It can be done. It has been proven and shown that it can be done. In a number of the Closing the Gap target areas we are making some progress. In terms of halving the gap in child mortality by 2018, we are on track: Indigenous child mortality rates have fallen by six per cent since 2008, and the gap has narrowed by 34 per cent since 1998. In terms of the target to halve the gap for Aboriginal Australians aged 20 to 24 in year 12 attainment or equivalent by 2020, we are on track: the rates of year 12 attainment for Indigenous students is up from 32 per cent in the 1990s to 60 per cent in 2014. We are making progress in those two areas.
Unfortunately, in other areas we are not on track. In terms of closing the gap between Indigenous and non-Indigenous kids in school attendance, we are not on track. We are not on track when it comes to halving the gap of employment outcomes between Indigenous and non-Indigenous Australians by 2018. We are not on track when it comes to closing the gap in life expectancy between Indigenous and non-Indigenous Australians within a generation. And we have had mixed progress in halving the gap for Indigenous children in reading, writing and numeracy achievement by 2018. So there is clearly more work to be done, and we do need to add that issue of incarceration to those Closing the Gap targets, because the rates of incarceration of young Indigenous men are simply too horrifying for us as a country to ignore any more.

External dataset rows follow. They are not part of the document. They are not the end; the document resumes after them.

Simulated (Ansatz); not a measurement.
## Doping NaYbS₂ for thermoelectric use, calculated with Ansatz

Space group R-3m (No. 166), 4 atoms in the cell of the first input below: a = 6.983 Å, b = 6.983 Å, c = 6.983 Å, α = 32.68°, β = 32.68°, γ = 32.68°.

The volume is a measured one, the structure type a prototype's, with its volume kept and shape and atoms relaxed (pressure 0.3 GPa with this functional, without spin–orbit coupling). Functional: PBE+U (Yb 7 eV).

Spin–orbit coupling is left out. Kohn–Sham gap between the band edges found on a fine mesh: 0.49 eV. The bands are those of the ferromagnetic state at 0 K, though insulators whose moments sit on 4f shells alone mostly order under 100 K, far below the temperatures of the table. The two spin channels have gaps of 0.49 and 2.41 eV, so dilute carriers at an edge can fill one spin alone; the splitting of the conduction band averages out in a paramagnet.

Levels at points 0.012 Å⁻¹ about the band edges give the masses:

In conclusion, I pay my respects to the Bidjigal and Gadigal people of our area. I respect you for the contribution you have made, for the nurturing you have given to the land for tens of thousands of years. If we are going to make progress on closing the gap, we need to ensure that we respect the Aboriginal people of Australia and their contribution to our nation, and that we harness that respect to break down prejudice, break down disadvantage and get on with genuinely closing the gap here in Australia.